Occasionally, we would meet in the early morning to paint, normally in nearby gardens, or at the goshalla, where we could practise landscape painting as the sun rose. I struggled with it – I had never painted with oils before and never even attempted landscape painting from life, so it was a challenge, but watching others who were more capable, was inspiring and a real education. Ramdas in particular was fascinating to watch. His speciality is outdoor painting and it was amazing to see the landscape appear like magic on his canvas, as he expertly blended the colours.
By the end of the second week, most of us were itching to start our paintings after so much preparation, and we soon got stuck in – first sketching, then slowly building up the areas of colour, all the time referring to our preparatory sketches. This experience was totally new to me. I’m not much of a painter, and I almost never have the patience to prepare so thoroughly for a piece of artwork. I had never even done this kind of painting before, where we were striving for such realism.
One of the things that Ramdas talked about on the first day was this challenge of presenting the spiritual world. He told us Srila Prabhupada stressed that people shouldn’t look at our paintings and think that these are made up characters and stories. He wanted people to really see and understand that Krsna is real – this was very important in developing the style of painting so unique to ISKCON. The artists drew greatly from paintings from the Renaissance to the 18th century, when traditional techniques and highly realistic portrayal of figures and landscapes were still prevalent.
We all tried to remember this as we painted and questions arose constantly. How can I make Krsna’s body look divine, whilst still humanlike and real? How blue is he actually? How much should his facial features be stylised (e.g. lotus eyes) ? Luckily we had such experienced guides on hand to answer all of them for us and this, along with watching them paint every day, gave us invaluable help.
I struggled with my painting, right up until the last day or two. I hadn’t done quite enough preparation, especially with the figure and working out the background, and I continually found myself staring at it, not really sure what I wanted to do next.
Working into the dusk…
I almost gave up, feeling quite discouraged and lured by the prospect of all the other activities going on during Kartik. However, after some help from Dhrti prabhu, I felt encouraged that I could finish what I had started.
On the last afternoon, I painted for hours. The hall where we painted was quiet – most people hadn’t come in that day. Suddenly, the painting began to come to life, to me, almost by accident! I wasn’t quite sure how things were starting to appear but slowly slowly, a background emerged, sunlight came in through the trees, Krsna’s parrots flew in and a pomegranate fell onto the ground!
Then I realised that Krsna was helping me. Doing this painting perfectly illustrated to me that Krsna really is the ability in man. I know I didn’t have the skill to do it myself, but being in the potent surroundings of Sri Vrindavan Dham with such wonderful devotee artists was a special experience.
My beautiful friend Radhe from France, working on her painting
That evening, senior managing members of the BBT came to see our paintings.

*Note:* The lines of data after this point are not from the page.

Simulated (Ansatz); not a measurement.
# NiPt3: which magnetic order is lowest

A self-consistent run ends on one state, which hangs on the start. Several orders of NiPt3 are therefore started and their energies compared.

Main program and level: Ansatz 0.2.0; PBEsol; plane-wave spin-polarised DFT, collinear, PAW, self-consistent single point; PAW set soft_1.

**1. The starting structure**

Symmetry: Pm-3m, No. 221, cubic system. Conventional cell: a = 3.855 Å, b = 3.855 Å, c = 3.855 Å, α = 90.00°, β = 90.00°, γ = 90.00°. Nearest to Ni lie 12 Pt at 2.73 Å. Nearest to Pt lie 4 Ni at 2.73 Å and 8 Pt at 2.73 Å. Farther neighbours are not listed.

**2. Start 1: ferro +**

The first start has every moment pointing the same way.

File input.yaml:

Dhrti’s painting – she’s a true expert…
One of Ramdas’s paintings – he did two!
When they were finished, I picked up all my things and carried out my canvas. I prayed that I wouldn’t have any accidents – crashes or splashes – on the way home. The sun was setting as I walked down the back streets, past rows of ashrams and sleeping cows. I passed a Russian couple who stopped me to look at the painting and exclaimed approvingly(in Russian). I prayed that they could see Krsna really there in the painting – I realised that that should be the aim. It was a quiet ending to an intensive experience and as I finally reached my room and put down my painting, safe and sound, I felt so grateful to have had the opportunity.
My painting still isn’t finished. I have now completely repainted Krsna’s face and changed many details, but I feel enthusiastic to finally finish it and start planning some new ones…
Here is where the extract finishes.